Donald Trump announces 25% tariff on imported cars. What does it mean? | 10 points

BySohil Sehran

Mar 27, 2025 06:12 AM IST

Donald Trump's 25 per cent auto tariff from April 3 may raise costs and cut sales, but he expects it to spur US factory openings and reshape the supply chain.

President Donald Trump on Wednesday announced a 25 per cent tariff on auto imports, saying it would boost domestic manufacturing and generate $100 billion annually.

US President Donald Trump signs an executive order in the Oval Office of the White House in Washington, DC, US, on March 26. Trump said he will be implementing a 25% tariff on auto imports, expanding a trade war.(Bloomberg)

US President Donald Trump signs an executive order in the Oval Office of the White House in Washington, DC, US, on March 26. Trump said he will be implementing a 25% tariff on auto imports, expanding a trade war.(Bloomberg)

“This will continue to spur growth. We will effectively be charging a 25 per cent tariff,” Donald Trump told reporters.

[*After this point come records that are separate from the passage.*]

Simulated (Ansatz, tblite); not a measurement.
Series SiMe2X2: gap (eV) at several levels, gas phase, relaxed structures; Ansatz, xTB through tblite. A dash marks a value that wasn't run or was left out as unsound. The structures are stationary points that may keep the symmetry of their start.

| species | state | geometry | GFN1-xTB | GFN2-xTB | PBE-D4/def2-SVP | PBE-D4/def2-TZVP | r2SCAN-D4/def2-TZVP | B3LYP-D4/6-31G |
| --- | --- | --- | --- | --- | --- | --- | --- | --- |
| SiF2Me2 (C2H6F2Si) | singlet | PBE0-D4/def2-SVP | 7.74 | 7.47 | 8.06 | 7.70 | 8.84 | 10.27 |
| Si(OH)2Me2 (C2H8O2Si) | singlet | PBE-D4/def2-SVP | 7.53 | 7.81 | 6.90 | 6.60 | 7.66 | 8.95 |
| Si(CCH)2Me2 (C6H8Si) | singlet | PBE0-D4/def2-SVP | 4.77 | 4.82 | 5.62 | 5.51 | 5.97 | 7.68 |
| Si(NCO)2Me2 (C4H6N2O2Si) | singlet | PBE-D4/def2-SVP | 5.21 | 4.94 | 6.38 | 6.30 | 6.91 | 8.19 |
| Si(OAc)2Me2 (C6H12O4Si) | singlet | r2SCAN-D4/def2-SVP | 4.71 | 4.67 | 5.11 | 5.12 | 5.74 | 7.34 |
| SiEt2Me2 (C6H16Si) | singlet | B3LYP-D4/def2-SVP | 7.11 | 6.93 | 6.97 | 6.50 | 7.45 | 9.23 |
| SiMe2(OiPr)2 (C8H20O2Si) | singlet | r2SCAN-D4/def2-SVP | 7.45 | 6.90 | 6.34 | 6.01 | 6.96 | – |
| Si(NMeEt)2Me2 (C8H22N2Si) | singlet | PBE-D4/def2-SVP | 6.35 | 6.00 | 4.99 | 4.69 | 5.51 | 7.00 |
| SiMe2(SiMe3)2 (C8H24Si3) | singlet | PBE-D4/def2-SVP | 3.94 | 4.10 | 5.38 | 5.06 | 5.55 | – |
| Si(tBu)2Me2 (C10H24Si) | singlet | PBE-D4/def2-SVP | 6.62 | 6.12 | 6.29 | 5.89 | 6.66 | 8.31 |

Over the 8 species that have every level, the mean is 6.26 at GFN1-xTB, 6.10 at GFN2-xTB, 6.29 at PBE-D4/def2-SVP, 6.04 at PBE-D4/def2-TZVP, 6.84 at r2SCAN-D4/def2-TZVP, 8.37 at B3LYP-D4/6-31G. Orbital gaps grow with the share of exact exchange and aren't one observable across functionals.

With the tariff taking effect from April 3, automakers could face rising costs and lower sales. However, Trump expects the move to drive factory openings in the United States and eliminate what he calls a “ridiculous” supply chain spanning the United States, Canada, and Mexico. Emphasising his stance, he said, “This is permanent.”

Trump has consistently maintained that auto import tariffs are a key policy of his presidency, expecting the added costs to push more production to the United States and reduce the budget deficit.

“We are looking at much higher vehicle prices. We are going to see reduced choice... These kinds of taxes fall more heavily on the middle and working class,” Mary Lovely, an economist and senior fellow at the Peterson Institute for International Economics told news agency Associated Press.

Lovely added that more households would be priced out of the new car market, where prices already average about $49,000, forcing them to hold on to ageing vehicles.

The United States imported nearly 8 million cars and light trucks last year, valued at $244 billion, with Mexico, Japan, and South Korea as the top sources. Auto parts imports totaled over $197 billion, primarily from Mexico, Canada, and China, according to the commerce department.

Here’s what’s changing and what to expect next?

Revenue generation: The White House expects these tariffs to generate around $100 billion annually. The administration believes that this revenue can help reduce the budget deficit and support American industries, but experts warn that increased costs could hurt consumer demand and economic growth.

Higher car prices: If automakers pass the full tariff cost onto buyers, the price of an imported vehicle could rise by around $12,500. With the average new car price already near $49,000, middle-class consumers may struggle to afford new vehicles.

Manufacturing shift: The Trump administration claims the tariffs will encourage automakers to move production to the US, creating jobs. Trump cited Hyundai's $5.8 billion steel plant in Louisiana as proof that his policies are working.

Long-term uncertainty: While the White House argues tariffs will strengthen the US auto industry, restructuring supply chains takes time. In the short term, automakers and consumers could face higher costs, and job losses may take place before any benefits materialise.

Impact on automakers: US and foreign carmakers rely on global supply chains, with many parts made in Mexico, Canada, and Asia. Automakers must now either absorb higher costs, pass them on to consumers, or restructure manufacturing, which could take years.

Market response: General Motors' stock fell nearly 3 per cent, Stellantis (owner of Jeep and Chrysler) dropped 3.6 per cent, while Ford saw a slight increase following Trump's announcement. Investors are wary of the long-term effects on profitability.

Global backlash: Leaders from Canada and the European Union (EU) criticised the tariffs, warning of economic disruptions. Canadian Prime Minister Mark Carney vowed to defend Canadian businesses, while the EU warned of damage to consumers and trade ties.

Retaliation risk: The tariffs could trigger a global trade war, with other nations imposing countermeasures. The EU has already threatened a 50 per cent tariff on US spirits, and Trump responded with a potential 200 per cent tax on European alcohol.

Tax deduction plan: Trump proposed a new tax incentive to offset higher car costs. He suggested allowing buyers to deduct interest on auto loans from their federal income taxes, but only for vehicles made in the US.

Trade impact: Economists warn that these tariffs could fuel inflation and limit consumer choices. They are part of Trump’s broader economic policy, which includes tariffs on steel, aluminum, computer chips, and energy products.